What was the capitalization status of the financial sector at the end of February 2009?

Dear Editor,

In the March 5, 2009 Stabroek News article titled ‘Bank of Guyana says financial sector adequately capitalized at Dec 2008’ the Bank of Guyana in response to purported continued deliberate attempts to mislead the public on the health of the financial system made it abundantly clear that Guyana’s financial sector was adequately capitalized until the end of December 2008. While a capital adequacy ratio (CAR) of 15.34% is indicative of soundness in an industry, it is not irrefutable proof of invulnerability. That is particularly true when an industry has leveraged heavily on foreign investment beyond the legally mandated limits.
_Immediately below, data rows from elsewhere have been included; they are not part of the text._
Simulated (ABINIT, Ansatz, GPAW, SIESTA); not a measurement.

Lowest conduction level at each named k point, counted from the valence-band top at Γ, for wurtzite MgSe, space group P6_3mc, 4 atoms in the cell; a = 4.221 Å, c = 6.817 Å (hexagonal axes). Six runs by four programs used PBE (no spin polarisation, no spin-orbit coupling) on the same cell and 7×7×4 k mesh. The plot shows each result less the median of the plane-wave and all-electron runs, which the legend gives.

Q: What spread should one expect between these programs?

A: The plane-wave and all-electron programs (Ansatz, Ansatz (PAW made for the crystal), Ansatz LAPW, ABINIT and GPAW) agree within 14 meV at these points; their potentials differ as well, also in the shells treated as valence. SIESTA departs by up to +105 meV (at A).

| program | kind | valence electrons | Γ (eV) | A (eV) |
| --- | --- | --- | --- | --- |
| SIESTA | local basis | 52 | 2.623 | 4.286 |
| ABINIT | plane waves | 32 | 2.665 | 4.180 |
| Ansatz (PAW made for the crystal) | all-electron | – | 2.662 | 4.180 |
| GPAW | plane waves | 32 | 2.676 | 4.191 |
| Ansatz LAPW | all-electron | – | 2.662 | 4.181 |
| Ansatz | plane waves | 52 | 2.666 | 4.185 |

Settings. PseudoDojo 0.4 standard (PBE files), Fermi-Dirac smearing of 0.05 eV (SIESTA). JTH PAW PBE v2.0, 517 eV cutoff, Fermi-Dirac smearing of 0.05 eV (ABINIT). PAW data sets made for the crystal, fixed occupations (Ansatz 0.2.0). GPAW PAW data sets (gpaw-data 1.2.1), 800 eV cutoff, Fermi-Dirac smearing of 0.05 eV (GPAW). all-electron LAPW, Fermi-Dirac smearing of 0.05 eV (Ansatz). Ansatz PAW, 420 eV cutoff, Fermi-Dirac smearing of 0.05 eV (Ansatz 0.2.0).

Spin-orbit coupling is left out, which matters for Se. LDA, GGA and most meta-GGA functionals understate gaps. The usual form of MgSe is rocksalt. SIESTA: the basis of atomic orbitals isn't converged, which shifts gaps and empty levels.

It is also true when an industry is not heavily regulated and is free to engage in risky activity without sanction or in the absence of an effective monitoring system. In a tightly linked industry the CAR is more vulnerable if one player fails causing a ripple effect within the industry and panic from the public. In times when an industry is highly leveraged with potentially risky foreign investment in a global recessionary environment, a high capital ratio is not a conclusive indicator of stability. The example of Clico (Guyana) is instructive. I can bet that it enjoyed a favourable CAR up to the end of December 2008 and we all know what happened by the end of February 2009.

My question to the Bank of Guyana is why stop at December 2008 and why not provide the figures and more importantly the real state of the industry up until the end of February 2009? Since the end of December 2008, Clico (Guyana)’s parent company CL Financial has been in virtual ruins, Clico (Bahamas) has been liquidated and other businesses linked to the parent company are floating in a quagmire.

Since December 2008, the stock markets around the world have plummeted, banks have failed, the entire financial sector has witnessed a frightening unwinding, the global recession has tightened its noose dramatically and the overwhelming prognosis is for continued doom and gloom. Since that time, the Stanford empire, which had extensive tentacles in the Caribbean financial sector, has become the subject of investigations by the US federal government. In a matter of two months since the end of December 2008 the world’s economy and financial markets have gone to hell in a hand basket leading to catastrophic losses.

After all, based on the Bank’s press release investments accounted for 39.9% of the industry’s total assets at the end December 2008. At February 19, 2009 the total foreign currency assets amounted to $83.7 billion, representing 33% of the $252 billion in total assets and comprising foreign currency investments of $68.9 billion and foreign currency deposits of $14.8 billion.

Foreign currency investments therefore represent 27.3% of the total assets of the financial industry of Guyana in a time when foreign markets are wracked with turmoil and failures. Is this level of foreign investment acceptable or even legal based on existing Guyana regulations for the financial sector? Maybe it is time the Bank of Guyana start telling the people of Guyana where exactly this money has been invested and the losses since December 2008 and the scale of anticipated losses in the future rather than provide the public with dated statistics. The Hand in Hand Trust Corporation disclosure is welcome and should be a sign of future conduct from the Bank of Guyana in providing proactive disclosure to the public.

While I understand the need to derail panic within the country, there is also a corresponding duty to prudently disclose information to the public to prevent exactly the fiasco of fear that accompanied the Clico (Guyana) meltdown. Now that the financial industry has “been exercising enhanced corporate governance practices and along with senior management have been very vigilant in the monitoring of their institutions’ foreign investments and have been putting contingency plans in place to deal with any adverse occurrences,” the public should be accordingly fully apprised of developments, good or bad, within the industry and the industry should have such information at its fingertips.